A couple of weeks ago, I blogged about Dr. Hatkoff's Love Scale quiz as discussed in Tara Parker-Pope's For Better: The Science Of A Good Marriage. In the comments to that post, Kate recommended that I might like a related book, "The Five Love Languages: How To Express Heartfelt Commitment To Your Mate," by Gary Chapman. I felt that the Love Scale quiz had really given me a lot of perspective; as such, I was excited to learn even more about people's individual styles of expressing and receving love.

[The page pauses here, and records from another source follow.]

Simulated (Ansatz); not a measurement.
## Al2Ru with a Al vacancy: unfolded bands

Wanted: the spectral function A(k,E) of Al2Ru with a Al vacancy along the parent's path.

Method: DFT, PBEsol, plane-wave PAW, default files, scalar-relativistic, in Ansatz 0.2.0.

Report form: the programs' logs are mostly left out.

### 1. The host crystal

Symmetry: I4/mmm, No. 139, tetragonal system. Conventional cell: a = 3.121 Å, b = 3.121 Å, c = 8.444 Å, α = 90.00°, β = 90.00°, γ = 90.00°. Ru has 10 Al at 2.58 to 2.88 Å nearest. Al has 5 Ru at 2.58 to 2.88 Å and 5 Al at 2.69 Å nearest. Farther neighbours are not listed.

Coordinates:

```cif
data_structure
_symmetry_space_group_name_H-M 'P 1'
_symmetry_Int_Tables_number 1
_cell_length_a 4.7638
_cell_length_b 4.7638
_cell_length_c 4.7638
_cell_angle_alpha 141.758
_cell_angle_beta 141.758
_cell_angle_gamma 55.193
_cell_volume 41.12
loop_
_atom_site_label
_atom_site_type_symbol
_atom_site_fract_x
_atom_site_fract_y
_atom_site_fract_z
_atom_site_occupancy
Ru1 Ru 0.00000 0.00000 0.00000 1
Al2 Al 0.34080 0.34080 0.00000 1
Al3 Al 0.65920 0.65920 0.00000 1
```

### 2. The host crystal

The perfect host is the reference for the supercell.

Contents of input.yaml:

The premise of the book is simple, the message, profound. We all have what Gary Chapman refers to as a, "Love Tank." Somewhat like an emotional gas tank, the fullness of our love tank reflects how much love we feel in our current relationship. When we are neglected, the level of our love tank drops. When our loved ones effectively communicate their love for us, the level of our love tank rises. The key to a strong marriage, Chapman says, is to consciously choose, day after to day, to fill our signifanct other's love tank.
While this might seem obvious at first, it can become an impossible task if we are not aware of our signifant other's, "Love Language." As Gary Chapman explains, every person has one dominant love language. And, unless our significant other communicates with us using that particular love language, nothing that they can do will make us feel truly loved.
Unlike Dr. Hatkoff's Love Scale quiz, which has six categories, Gary Chapman outlines five love languages:
Words of Affirmation. This love language is marked by the desire to hear words of encouragement, approval, and appreciation.
Quality Time. This love language is marked by the desire to actively spend time with our signifant other, having meaningful conversations or sharing recreational activities.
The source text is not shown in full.